Thursday, March 29, 2012

Supreme Superlatives, Part 2

Lyle Denniston, of SCOTUSblog, ladies and gents.  Shorter SCOTUS:  "Bill's too long, didn't read."

The Supreme Court spent 91 minutes Wednesday operating on the assumption that it would strike down the key feature of the new health care law, but may have convinced itself in the end not to do that because of just how hard it would be to decide what to do after that.  A common reaction, across the bench, was that the Justices themselves did not want the onerous task of going through the remainder of the entire 2,700 pages of the law and deciding what to keep and what to throw out, and most seemed to think that should be left to Congress.  They could not come together, however, on just what task they would send across the street for the lawmakers to perform.  The net effect may well have shored up support for the individual insurance mandate itself.
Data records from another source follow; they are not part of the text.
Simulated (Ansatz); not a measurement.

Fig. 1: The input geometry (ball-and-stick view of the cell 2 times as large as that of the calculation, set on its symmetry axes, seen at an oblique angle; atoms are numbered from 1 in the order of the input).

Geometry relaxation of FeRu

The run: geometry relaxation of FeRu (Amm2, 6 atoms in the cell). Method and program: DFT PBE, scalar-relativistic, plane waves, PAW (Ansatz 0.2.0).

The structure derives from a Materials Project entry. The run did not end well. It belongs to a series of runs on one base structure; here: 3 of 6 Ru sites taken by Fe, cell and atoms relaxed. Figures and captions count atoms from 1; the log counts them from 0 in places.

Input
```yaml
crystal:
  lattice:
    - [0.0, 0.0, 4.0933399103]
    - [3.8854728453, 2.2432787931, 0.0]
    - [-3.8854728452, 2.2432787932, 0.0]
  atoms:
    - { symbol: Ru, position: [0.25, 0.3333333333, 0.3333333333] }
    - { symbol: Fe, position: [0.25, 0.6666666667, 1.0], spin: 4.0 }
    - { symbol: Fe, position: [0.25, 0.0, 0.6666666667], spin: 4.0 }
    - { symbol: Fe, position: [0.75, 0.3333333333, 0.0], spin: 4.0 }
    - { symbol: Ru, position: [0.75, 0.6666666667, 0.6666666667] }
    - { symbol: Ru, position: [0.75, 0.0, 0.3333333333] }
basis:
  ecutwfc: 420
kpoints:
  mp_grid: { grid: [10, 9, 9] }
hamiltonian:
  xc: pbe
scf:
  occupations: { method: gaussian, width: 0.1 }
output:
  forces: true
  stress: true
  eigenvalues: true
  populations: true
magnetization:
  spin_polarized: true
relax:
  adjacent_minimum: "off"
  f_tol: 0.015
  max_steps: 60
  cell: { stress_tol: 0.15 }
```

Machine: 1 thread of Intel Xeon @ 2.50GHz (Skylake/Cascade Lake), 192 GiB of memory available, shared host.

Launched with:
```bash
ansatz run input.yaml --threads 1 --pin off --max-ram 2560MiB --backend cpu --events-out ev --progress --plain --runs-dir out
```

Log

The dilemma could be captured perfectly in two separate comments by Justice Antonin Scalia — first, that it “can’t be right” that all of the myriad provisions of the law unrelated to the mandate had to fall with it, but, later, that if the Court were to strike out the mandate, “then the statute’s gone.”  Much of the lively argument focused on just what role the Court would more properly perform in trying to sort out the consequences of nullifying the requirement that virtually every American have health insurance by the year 2014.


The Wednesday morning argument offered the Court three mutually exclusive options: strike down all of the Affordable Care Act along with the mandate (the challengers’ position), strike down only two core changes in the way the health insurance system works (the government position), and strike down nothing but the mandate (the position of a Court-appointed lawyer).   Not one seemed to be especially appealing to members of the Court, and each of the three lawyers who came to the lectern faced tough and often skeptical questioning, from across the bench.

Congress’s capacity to react in a sensible way also came into some question, particularly from Justice Scalia and, in a way, from Justice Anthony M. Kennedy, both of whom seemed to harbor doubts that the lawmakers would be up to the task of working out a new health care law if this one failed, either totally or partially.  Scalia noted the problems in the filibuster-prone Senate.  Kennedy wondered whether expecting Congress to perform was a reference to “the real Congress or a hypothetical Congress.”

At this point it's looking like the health care law will stand not on its legal merits, but because the only people less inclined to expend energy to fix the law than Antonin Scalia is Congress itself.

Awesome.  Washington is full of awesome.